Rossi X-ray Timing Explorer explained

Rossi X-ray Timing Explorer
Names List:	Explorer 69 RXTE XTE
Image Alt:	RXTE 3D Model
Mission Type:	Astronomy
Operator:	NASA
Cospar Id:	1995-074A
Satcat:	23757
Website:	RXTE home page
Mission Duration:	16 years (achieved)
Spacecraft:	Explorer LXVIX
Spacecraft Type:	Rossi X-ray Timing Explorer
Spacecraft Bus:	X-ray Timing Explorer
Manufacturer:	Goddard Space Flight Center
Power:	800 watts
Launch Date:	30 December 1995, 13:48:00 UTC
Launch Rocket:	Delta II 7920-10 (Delta 230)
Launch Site:	Cape Canaveral, SLC-17A
Launch Contractor:	McDonnell Douglas Astronautics Company
Entered Service:	30 December 1995
Deactivated:	12 January 2012
Decay Date:	30 April 2018 ^[1]
Orbit Reference:	Geocentric orbit^[2]
Orbit Regime:	Low Earth orbit
Orbit Inclination:	28.50°
Orbit Period:	92.60 minutes
Apsis:	gee
Programme:	Explorer program
Previous Mission:	Solar Anomalous and Magnetospheric Particle Explorer (Explorer 68)
Next Mission:	Fast Auroral SnapshoT Explorer (Explorer 70)

The Rossi X-ray Timing Explorer (RXTE) was a NASA satellite that observed the time variation of astronomical X-ray sources, named after physicist Bruno Rossi. The RXTE had three instruments — an All-Sky Monitor, the High-Energy X-ray Timing Experiment (HEXTE) and the Proportional Counter Array. The RXTE observed X-rays from black holes, neutron stars, X-ray pulsars and X-ray bursts. It was funded as part of the Explorer program and was also called Explorer 69.

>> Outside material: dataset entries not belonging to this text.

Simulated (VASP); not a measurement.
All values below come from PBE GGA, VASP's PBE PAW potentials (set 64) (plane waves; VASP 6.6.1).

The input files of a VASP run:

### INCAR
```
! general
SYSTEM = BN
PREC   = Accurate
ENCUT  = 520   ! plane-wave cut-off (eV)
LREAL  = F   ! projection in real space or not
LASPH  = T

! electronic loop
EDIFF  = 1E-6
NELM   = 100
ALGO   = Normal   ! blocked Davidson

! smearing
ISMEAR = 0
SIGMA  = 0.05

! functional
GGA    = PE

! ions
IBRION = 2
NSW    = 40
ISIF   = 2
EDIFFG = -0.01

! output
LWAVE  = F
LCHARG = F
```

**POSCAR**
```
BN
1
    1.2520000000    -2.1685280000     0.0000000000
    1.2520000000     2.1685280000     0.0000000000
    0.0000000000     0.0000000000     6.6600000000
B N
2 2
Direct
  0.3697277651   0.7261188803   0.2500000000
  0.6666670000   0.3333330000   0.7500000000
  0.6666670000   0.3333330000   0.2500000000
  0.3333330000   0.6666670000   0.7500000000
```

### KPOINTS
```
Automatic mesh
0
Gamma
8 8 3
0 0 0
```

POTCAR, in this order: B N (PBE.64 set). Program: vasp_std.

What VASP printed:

RXTE had a mass of and was launched from Cape Canaveral on 30 December 1995, at 13:48:00 UTC, on a Delta II launch vehicle. Its International Designator is 1995-074A.^[3]

Mission

The X-Ray Timing Explorer (XTE) mission has the primary objective to study the temporal and broad-band spectral phenomena associated with stellar and galactic systems containing compact objects in the energy range 2--200 KeV and in time scales from microseconds to years. The scientific instruments consists of two pointed instruments, the Proportional Counter Array (PCA) and the High-Energy X-ray Timing Experiment (HEXTE), and the All Sky Monitor (ASM), which scans over 70% of the sky each orbit. All of the XTE observing time were available to the international scientific community through a peer review of submitted proposals. XTE used a new spacecraft design that allows flexible operations through rapid pointing, high data rates, and nearly continuous receipt of data at the Science Operations Center (SOC) at Goddard Space Flight Center via a Multiple Access link to the Tracking and Data Relay Satellite System (TDRSS). XTE was highly maneuverable with a slew rate of greater than 6° per minute. The PCA/HEXTE could be pointed anywhere in the sky to an accuracy of less than 0.1°, with an aspect knowledge of around 1 arcminute. Rotatable solar panels enable anti-sunward pointing to coordinate with ground-based night-time observations. Two pointable high-gain antennas maintain nearly continuous communication with the TDRSS. This, together with 1 GB (approximately four orbits) of on-board solid-state data storage, give added flexibility in scheduling observations.^[3]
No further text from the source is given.